Opinion: Who is Advising Adam Kinzinger?
Someone needs to tell the truth, all right. Adam, what were you thinking?

I know what you're thinking.
"With a headline and featured image like that, this guy must be an ignorant TRUMP-et! A delusional Q-Anon conspiracy theorist!"
That thought was then probably followed by your favorite expletive attached to whatever epithet you normally use to cruise hashtags on social media under a fake name, anonymous photo, and some kind of raised fist/communist rose paired with any variation of #ReSiStAnCe(!).
I get it. We live in angry times, and some have the right to tweet.
In case you cared to read beyond the first advertisement, no, I am not a delusional follower of Q-Anon, trusting the plan two weeks at a time. No, I'm not willing to volunteer for a hot Civil War to install Donald Trump as God Emperor of the new Holy American Empire. No, I don't believe the Jews are using space lasers to destroy our food supply or whatever other nonsense is trending on Twitter that makes lazy fodder for late night comedy show writers and social media memes but does its real intended job of drowning out genuine critique of American neo-liberalism.
That said, I am a sucker for watching people throw away their potential and everything they've worked for most of their lives. I can't help it. It's why reality television is so popular. I've done it myself. You're reading my words on this little website right now rather than buying all your daily goods from my "Everything Store" while I moonlight in asteroid mining speculation and have estates in every country on every continent.
And that throwing away of potential appears to be what Adam Kinzinger or whoever is advising Adam Kinzinger, is trying to do with his elected career.
Sunday night, Adam Kinzinger of Illinois' 16th District launched a new "movement" called Country 1st.
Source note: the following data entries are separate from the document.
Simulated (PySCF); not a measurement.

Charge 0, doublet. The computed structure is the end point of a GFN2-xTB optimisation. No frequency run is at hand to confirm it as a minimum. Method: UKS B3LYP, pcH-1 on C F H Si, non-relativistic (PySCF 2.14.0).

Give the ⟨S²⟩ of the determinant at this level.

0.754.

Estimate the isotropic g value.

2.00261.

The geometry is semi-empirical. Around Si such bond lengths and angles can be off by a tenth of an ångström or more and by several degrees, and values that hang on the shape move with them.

Country 1st is not to be confused with America First, of course. The fine people over at Country 1st have standards and wouldn't dare stand for that rabble in their club. Ew.
Using a mid-day talk show impotence commercial template and with all the drama and emotion of a debut YouTube ad for a tech startup app that connects climate change conscious free-range avocados with like-minded fruits and nuts, Kinzinger delivered a 6-minute soliloquy directed toward his Republican Party outlining his new movement as a home for "principled Americans who are tired of the poisonous extremism that has overtaken our beloved nation's politics."
You can view the speech below:
"Someone needs to tell the truth," Kinzinger opens. "Someone needs to say what history needs to hear. So here I am. The Republican Party has lost its way..."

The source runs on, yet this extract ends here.